The New York State Department of Taxation and Finance has released revisions to its draft business corporate franchise tax regulations interpreting the general rules in Tax Law 210-A for computing the business apportionment factor under New York State corporate tax reform, which went into effect in 2015. The revisions, if promulgated, will impact many businesses, including those in the financial services industry. Draft Apportionment Rules, Part 4 (N.Y.S. Dep't of Taxation & Fin., released July 18, 2019). The new draft comes just two weeks after the Department released other draft regulation revisions relating to digital products and other services and other business receipts.
The latest revisions are extensive in scope, and include both changes to provisions in the previous draft version and the addition of some entirely new provisions. Some of the more notable changes and additions are summarized below:
Business receipts. The latest draft changes the definition of "business receipts" includable in the apportionment factor, so that the term now includes receipts from unusual events that are not received in the regular course of the taxpayer's business. This would be a departure from both the long-standing Article 9-A practice which, for example, excluded from the factor receipts from sales of capital assets or from sales outside the ordinary course of the taxpayer's business and from the earlier version of the draft regulation, which specifically excluded receipts from unusual events.
Marked to market financial instruments. "Qualified financial instruments" ("QFIs"), which are prescribed financial instruments marked to market by the taxpayer, qualify for the election to use an 8% fixed apportionment method. The new draft rule provides that securities held by a dealer that meet one of the exceptions from being marked to market for federal income tax purposes under IRC 475(b)(1) such as securities held for investment will not be considered marked to market for apportionment purposes and, thus, will not be considered QFIs eligible for the 8% election, even where the dealer has not identified the securities for purposes of the marked to market exception under IRC 475(b)(2). The result of this new draft rule would appear to be that a corporation could have securities that are actually marked to market for federal income tax purposes, but that do not qualify as QFIs for Article 9-A purposes. As a result, a securities dealer having marked to market income for both federal and Article 9-A purposes may be required to source that income in the apportionment factor under the prescribed customer sourcing methods.

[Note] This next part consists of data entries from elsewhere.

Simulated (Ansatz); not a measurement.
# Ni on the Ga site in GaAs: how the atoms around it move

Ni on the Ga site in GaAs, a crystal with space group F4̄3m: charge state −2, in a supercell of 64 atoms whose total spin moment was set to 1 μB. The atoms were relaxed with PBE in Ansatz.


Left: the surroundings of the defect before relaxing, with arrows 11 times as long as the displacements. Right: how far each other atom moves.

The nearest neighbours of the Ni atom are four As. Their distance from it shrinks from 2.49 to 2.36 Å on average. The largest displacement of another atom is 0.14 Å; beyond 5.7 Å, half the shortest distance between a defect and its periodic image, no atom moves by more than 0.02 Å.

Broker-dealer sourcing. Various categories of receipts of registered broker-dealers are subject to special sourcing rules. A new rule provides that the term "registered broker or dealer" does not include any corporation that is merely a partner or member in a broker-dealer entity but is not itself a registered broker or dealer.
Discretionary adjustments. The new draft now specifies that the party seeking to vary the apportionment factor bears the burden of proof to demonstrate by "clear and convincing evidence" that the standard formula does not result in a proper reflection of the taxpayer's business income or business capital in the State, and that the application of the standard formula attributes income or capital to the State that is "out of all proportion" to the business transacted by the taxpayer in the State. The earlier version permitted a discretionary adjustment whenever the factor did not "properly reflect" income or capital. The draft contains new examples involving financial services, including one involving a corporation with 95% of its income consisting of dividends and net gains from investments in stock, and 5% consisting of fees for investment advisory services. The example concludes that a discretionary adjustment would be made to include the otherwise excluded dividends and net gains in the apportionment factor in order to properly reflect the taxpayer's business income in the State.
Credit card processing services. Receipts received by credit card processors for authorizing, clearing, and settlement are sourced to where the processor's customer accesses the processor's network, with receipts not specifically addressed by statute sourced to New York based on an average of (i) 8% (roughly based on New York's share of U.S. GDP) and (ii) the percentage of customer "access points" in New York out of all of its access points in the United States. The draft contains a new sourcing method applicable to third-party processors, including receipts from volume-based activities, where the processor cannot identify the access points. In that case, the draft provides for sourcing to New York the processor's other receipts based on the average of (i) 8% and (ii) the percentage of customers with "billing addresses" in the State.
The draft regulations also contain new rules for apportioning interest income and net gains from asset-backed securities and other government agency debt, interest income, and net gains from corporate bonds, brokerage commission receipts, and net interest income from federal funds.
The Department is seeking comments by October 18, 2019. While the draft regulations contain helpful guidance, they cannot be relied upon by taxpayers until they are adopted, although the Department has not provided a timetable for their adoption. The New York City Department of Finance has indicated on its Business Corporation Tax FAQ page that it intends to issue rules that correspond to the regulations issued by New York State under Article 9-A where the underlying statutes correspond, and that corporations can rely on draft regulations posted on New York State's website until such time as the City issues its regulations.